[Pronunciation Assessment] Is there a way to improve the results using a custom model?

Question

[Pronunciation Assessment] Is there a way to improve the results using a custom model?

Francis W 0

I've been experimenting with the pronunciation assessment service. My use case involves scripted assessment in Canadian French (i.e., fr-CA). So far, I've had the most success with the configuration where enableMiscue is set to false, as I have found the results to be easier to interpret and more consistent than when the option is turned on. Ideally, I would like to get phoneme granularity, but from what I've read in the docs, that option is only available for en-US.

I've also experimented with the en-US dialect, and I must say that I'm impressed with the results. Unfortunately, I can't say the same for fr-CA. It's not that the latter is "bad", but from what I've seen, it's not quite ready for "prime time." While it performs well overall, it fails in a lot of situations. At some point, I considered that there might be something wrong with my French, but I double-checked using AI-synthesized audio, and the service fails at the same places. There are numerous examples, and my goal is not to list them all here, but the service systematically fails to detect the word dehors. In other cases, the service fails for plural words (e.g., parents fails, while parent works fine).

That being said, I would really like to use the pronunciation assessment service for my use case, so I'm looking for workarounds. I read about the custom speech service, and I was wondering whether it would be possible to train custom speech models to be used in the context of pronunciation assessment. At the very least, it would be nice to have a way to report inaccuracies in the returned assessments so that the fr-CA model could be updated. I'm also open to any other recommendations that could make the fr-CA model work better for me.

Thank you very much for your time and support.

Francis

SriLakshmi C 6,250 Reputation points Microsoft External Staff Moderator

2024-10-04T09:54:22.7666667+00:00

Hello Francis W,

We are reaching out to the internal team to get more information related to your query and will get back to you as soon as we have an update.

Thank you!
SriLakshmi C 6,250 Reputation points Microsoft External Staff Moderator

2024-10-05T05:56:41.4+00:00

Hello Francis W, Greetings!

To improve the results from Azure's pronunciation assessment service for Canadian French (fr-CA), consider creating custom speech models using recordings from native speakers. This allows you to address specific pronunciation inconsistencies, such as with words like "dehors" and plural forms.

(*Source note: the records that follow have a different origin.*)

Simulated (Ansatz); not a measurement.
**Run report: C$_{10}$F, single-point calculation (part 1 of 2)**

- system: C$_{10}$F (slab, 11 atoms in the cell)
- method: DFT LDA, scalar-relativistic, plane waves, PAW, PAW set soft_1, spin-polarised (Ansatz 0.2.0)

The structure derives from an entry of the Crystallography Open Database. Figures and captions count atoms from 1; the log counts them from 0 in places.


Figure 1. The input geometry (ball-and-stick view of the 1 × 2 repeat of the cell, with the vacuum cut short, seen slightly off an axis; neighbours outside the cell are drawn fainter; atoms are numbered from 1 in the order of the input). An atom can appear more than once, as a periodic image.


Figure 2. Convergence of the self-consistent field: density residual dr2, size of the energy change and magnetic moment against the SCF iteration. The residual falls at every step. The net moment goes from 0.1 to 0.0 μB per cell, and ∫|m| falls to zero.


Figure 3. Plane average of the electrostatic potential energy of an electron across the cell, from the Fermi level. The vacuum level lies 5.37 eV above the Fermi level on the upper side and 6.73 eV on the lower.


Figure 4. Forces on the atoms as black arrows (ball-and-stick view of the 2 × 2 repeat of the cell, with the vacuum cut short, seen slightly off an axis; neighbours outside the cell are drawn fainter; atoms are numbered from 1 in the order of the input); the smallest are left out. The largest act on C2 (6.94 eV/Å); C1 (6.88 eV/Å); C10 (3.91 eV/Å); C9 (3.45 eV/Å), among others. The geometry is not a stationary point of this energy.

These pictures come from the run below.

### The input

Experimenting with the pronunciation assessment API's parameters can also help. Since disabling the enableMiscue option yielded clearer results for you, continue testing other configuration settings, such as sensitivity levels.

Stay updated on Azure's documentation and community forums for any improvements or new features that could enhance your experience. You can consider other Azure services, like Text-to-Speech or Language to provide a more comprehensive solution for your pronunciation assessment needs.

Please let us know if you have any further questions. Thank you!
SriLakshmi C 6,250 Reputation points Microsoft External Staff Moderator

2024-10-07T05:33:09.9666667+00:00

Hello Francis W,

Following up to see if the above response was helpful. Thank you!
Francis W 0 Reputation points

2024-10-07T11:34:44.12+00:00

Hello @SriLakshmi C ,

Thank you for your response.

You write:

To improve the results from Azure's pronunciation assessment service for Canadian French (fr-CA), consider creating custom speech models using recordings from native speakers.

By that, do you mean that there is a way to create a custom model and to later use that model in the context of the pronunciation assessment service?

Thank you for clarifying.

Francis
Francis W 0 Reputation points

2024-10-09T11:32:37.03+00:00

@SriLakshmi C ,

Thank you for clarifying.

Thank you very much for your time and support! :)

Francis
Francis W 0 Reputation points

2024-10-09T11:34:59.9833333+00:00

@SriLakshmi C (Quadrant Resource LLC) ,

Understood! Thanks again for your time and support! :)

Francis
SriLakshmi C 6,250 Reputation points Microsoft External Staff Moderator

2024-10-14T10:25:28.27+00:00

Hello Francis W,

I'm glad to hear that my response was helpful to you. And thanks for sharing the information, which might be beneficial to other community members reading this thread as solution. Since the Microsoft Q&A community has a policy that "The question author cannot accept their own answer. They can only accept answers by others ", so I'll convert the previous response to an answer in case you'd like to accept the answer. This will help other users who may have a similar query find the solution more easily. If you have any further questions or concerns, please don't hesitate to ask. We're always here to help.

Thank you!
SriLakshmi C 6,250 Reputation points Microsoft External Staff Moderator

2024-10-15T09:21:53.73+00:00

Hi Francis W,

Did you got any chance to check the below provided response?

Thank you!

1 answer

Your answer

SriLakshmi C 6,250 Reputation points Microsoft External Staff Moderator

2024-10-04T09:54:22.7666667+00:00

Hello Francis W,

We are reaching out to the internal team to get more information related to your query and will get back to you as soon as we have an update.

Thank you!
SriLakshmi C 6,250 Reputation points Microsoft External Staff Moderator

2024-10-05T05:56:41.4+00:00

Hello Francis W, Greetings!

To improve the results from Azure's pronunciation assessment service for Canadian French (fr-CA), consider creating custom speech models using recordings from native speakers. This allows you to address specific pronunciation inconsistencies, such as with words like "dehors" and plural forms.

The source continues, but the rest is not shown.